My recent family holidays took me to Croatia, a beautiful country which I already wanted to visit years ago, before Yugoslavia split apart. We drove through Germany and Austria before arriving in Slovenia and finally in Croatia more exactly to the Plitvice Lakes. When the Third Balkan War broke out back in 1991, the maps which were displayed during the head news on TV always made me aware of how close to the country I lived an armed conflict was taking place in Europe.
Now, driving my way through Slovenia and Croatia, I couldn't help but thinking about this tragic event and I scrutinized the landscape to detect some scars that could have been left by this war. But I noticed that in the area we drove through most oft the streets and houses were quite new. Only a few house fronts were covered with bullet holes.

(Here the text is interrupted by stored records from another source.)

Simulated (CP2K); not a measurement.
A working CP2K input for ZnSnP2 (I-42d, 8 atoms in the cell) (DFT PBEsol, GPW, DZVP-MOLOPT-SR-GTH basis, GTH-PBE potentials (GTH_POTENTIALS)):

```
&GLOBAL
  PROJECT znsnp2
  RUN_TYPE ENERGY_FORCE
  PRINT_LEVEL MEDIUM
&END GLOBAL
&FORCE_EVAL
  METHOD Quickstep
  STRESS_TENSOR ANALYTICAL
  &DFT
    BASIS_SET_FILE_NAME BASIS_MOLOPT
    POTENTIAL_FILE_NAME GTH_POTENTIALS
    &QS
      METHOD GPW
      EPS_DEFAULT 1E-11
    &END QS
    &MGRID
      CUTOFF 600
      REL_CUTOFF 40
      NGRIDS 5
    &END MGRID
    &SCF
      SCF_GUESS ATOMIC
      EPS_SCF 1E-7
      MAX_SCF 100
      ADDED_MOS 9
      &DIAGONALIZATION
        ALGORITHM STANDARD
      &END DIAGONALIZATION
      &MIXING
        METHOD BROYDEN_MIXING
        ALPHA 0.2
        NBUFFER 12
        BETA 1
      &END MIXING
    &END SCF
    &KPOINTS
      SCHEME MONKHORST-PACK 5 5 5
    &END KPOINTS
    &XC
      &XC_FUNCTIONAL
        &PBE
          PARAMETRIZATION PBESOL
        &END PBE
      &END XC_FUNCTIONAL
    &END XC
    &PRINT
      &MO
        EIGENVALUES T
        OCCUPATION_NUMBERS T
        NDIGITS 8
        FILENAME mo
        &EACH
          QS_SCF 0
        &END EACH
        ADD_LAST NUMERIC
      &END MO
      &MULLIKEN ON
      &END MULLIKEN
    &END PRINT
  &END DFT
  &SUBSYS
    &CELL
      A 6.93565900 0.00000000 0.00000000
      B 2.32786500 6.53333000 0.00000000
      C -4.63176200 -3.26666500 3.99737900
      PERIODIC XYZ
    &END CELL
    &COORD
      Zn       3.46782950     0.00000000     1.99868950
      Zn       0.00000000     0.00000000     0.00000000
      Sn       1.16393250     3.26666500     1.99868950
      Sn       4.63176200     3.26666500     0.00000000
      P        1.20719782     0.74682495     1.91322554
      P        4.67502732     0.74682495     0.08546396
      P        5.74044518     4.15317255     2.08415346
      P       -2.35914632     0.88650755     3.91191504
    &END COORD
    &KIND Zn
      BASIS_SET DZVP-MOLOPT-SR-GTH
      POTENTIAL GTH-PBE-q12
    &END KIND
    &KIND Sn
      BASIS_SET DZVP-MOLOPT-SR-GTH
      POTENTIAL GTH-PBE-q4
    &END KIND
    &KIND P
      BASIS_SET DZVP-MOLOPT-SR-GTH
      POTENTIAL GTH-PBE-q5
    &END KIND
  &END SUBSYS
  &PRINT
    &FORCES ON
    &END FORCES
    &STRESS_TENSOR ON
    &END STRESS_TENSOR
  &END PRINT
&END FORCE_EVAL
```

While I was in Plitvice I read in one of my travel guides that it was exactly in this area of these beautiful lakes, that some of the first people had been killed in late March 1991. This "Plitvice Lakes incident" is also known in Croatian as "Plitvice Bloody Easter". This incident "contributed significantly to the worsening ethnic tensions that were to be at the heart of the subsequent Croatian War of Independence." as explained on Wikipedia (http://en.wikipedia.org/wiki/Plitvice_Lakes_incident). Now I was there with my family to spend some enjoyable days and to contemplate the striking beauty of the landscape.
I read also that Slovenia, the first province of former Yugoslavia to declare it's independence and the first one to be accepted as a full member in the European Union, had been (maybe still is) opposed to the admission of Croatia in the EU because of territorial conflicts between both countries and I thought: Crazy! Political problems are being exported from one structure - Yugoslavia, and imported into an other one - the European Union. Inveterately human!
Reading "The Goddess and the Bull" by Michael Balter about the excavation of the neolithic site in Catalhüyük - I came across interesting fact that it was not agriculture that made people choose a sedentary life and that settlements hat been created long before agriculture was invented. This leads to a important question which archaeologists try to address through their exploration of the past: What made people want to live together in the first place? I liked very much how Balter linked this issue to our present and future by writing: "if we could understand a little better why we all wanted to live together, maybe we would bet better at doing it."
The language differences between the former Yugoslavian provinces and regions has also been a major issue during the conflict and remains an important element in the endeavors to gain or to construct a national identity. When years ago people were said to speak Serbo-Crotatian now they speak Serbian or Croatian which in itself is a mix of the dialects Chakavian, Kakavian and Shtokavian. In a language forum I found an interesting post with questions concerning the similarities or differences between the languages Serbian, Bosnian and Croatian and a very interesting answer which gives an indication of the complexity of the matter http://forum.wordreference.com/showthread.php?t=36982.
Reading about the language conflicts I could recall a situation in one of the schools I work with, where a few girls tried to teach me the differences between Croatien and Bosnian or Bosniak. The words they chose as examples were very close and sometimes differed only by their intonation. The process of bringing up language differences to construct ethnic or national barriers seemed to have been triggered already. Language is never a neutral or non-political subject. Some may say that it's not the role of the school to address political issues and many teachers will avoid this kind of subject or will simply not be aware of their implications. Especially in Europe we should take this very seriously and teach young people how and why language conventions are constructed, that language barriers are as artificial as territorial barriers and that language is not only a tool to think with but also a tool to construct realities and an instrument that is used to include or exclude others.
The recent conflicts in Belgium between the French-speaking region of Wallonia and the Dutch-speaking region of Flanders is a current example which shows the deep political implications of language differences. If teachers in schools don't want to tackle such problems, who else will? Should we wait until children are grown up to discuss their histories, differences and similarities and how much the construction of their identities is linked to language?